Wednesday, April 22nd: Gordon C.C. Douglas, Post-Doc at New York University presents: “Methodological Considerations for a Cultural Sociology of Urban Planning”

Please join us April 22nd, 1126 E. 59th Street, Rm 401, 4:30-5:50, for the second City, Society and Space workshop of the quarter!  We are excited to have Gordon C.C. Douglas (2014 PhD) Post-Doc at the Institute for Public Knowledge at New York University present his recent work: “Methodological Considerations for a Cultural Sociology of Urban Planning”, a discussion of some of his recent qualitative work in progress.

As usual, food and drink will be provided!
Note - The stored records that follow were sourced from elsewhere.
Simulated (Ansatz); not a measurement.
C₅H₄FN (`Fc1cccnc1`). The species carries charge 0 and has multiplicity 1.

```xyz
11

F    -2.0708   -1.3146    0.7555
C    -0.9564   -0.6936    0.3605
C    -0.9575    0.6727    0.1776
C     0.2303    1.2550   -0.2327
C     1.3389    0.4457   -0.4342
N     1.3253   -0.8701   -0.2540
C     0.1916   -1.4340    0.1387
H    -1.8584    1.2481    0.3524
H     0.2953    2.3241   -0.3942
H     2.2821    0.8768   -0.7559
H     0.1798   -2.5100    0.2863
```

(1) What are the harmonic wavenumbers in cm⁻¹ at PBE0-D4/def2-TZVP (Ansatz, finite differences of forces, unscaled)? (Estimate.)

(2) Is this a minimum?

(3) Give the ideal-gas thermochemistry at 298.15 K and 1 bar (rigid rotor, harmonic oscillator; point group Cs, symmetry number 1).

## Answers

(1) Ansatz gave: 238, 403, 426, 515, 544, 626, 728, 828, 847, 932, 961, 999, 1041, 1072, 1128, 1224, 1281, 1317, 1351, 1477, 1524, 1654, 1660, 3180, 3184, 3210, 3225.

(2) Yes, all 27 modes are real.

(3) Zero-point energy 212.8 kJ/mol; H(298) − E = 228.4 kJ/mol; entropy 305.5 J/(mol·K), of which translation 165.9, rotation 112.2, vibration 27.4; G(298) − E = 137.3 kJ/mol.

The abstract for the talk is below:

“This talk, building out of a couple of projects-in-progress, will focus on exploring two elements of classical Chicago urban sociology that might fruitfully be connected, debated, and revived: the explicit sociological analysis of urban planning, and the tradition of naturalistic and “journalistic” research and reportage. Sociological scholarship on urban planning, policy, development, and design has been central yet sporadic in urban sociology and has not been effectively codified. Meanwhile, the empirical art of what Robert Park called “nosing around,” and what I expand to mean the walking of a city or neighborhood, talking to informants, observing, understanding, and reporting cultural phenomena, has new relevance as qualitative methodologists speak up for the unique advantages of their trade (rather than washing them over with quantitative language) and recognize the importance of public communication. Posing several studies of my own as cases for brief analysis and discussion, I will consider the potential advantages and disadvantages of an adaptive, story-driven, naturalistic approach to a cultural sociology of urban planning. I hope to provoke discussion not only of the epistemological importance of the sociology of planning per se, but of the controversial methodological standing of a more “journalistic” form of sociological reportage and the potential value (and pitfalls) of bringing such an approach to the study of urban planning, policy, and development.”
 
(In lieu of a paper version of the talk itself, Gordon will provide an example of one of the studies he will pose as a case of qualitative research on the cultures of urban planning, a previously unpublished chapter from his forthcoming book, as well as the methods appendix from that study.)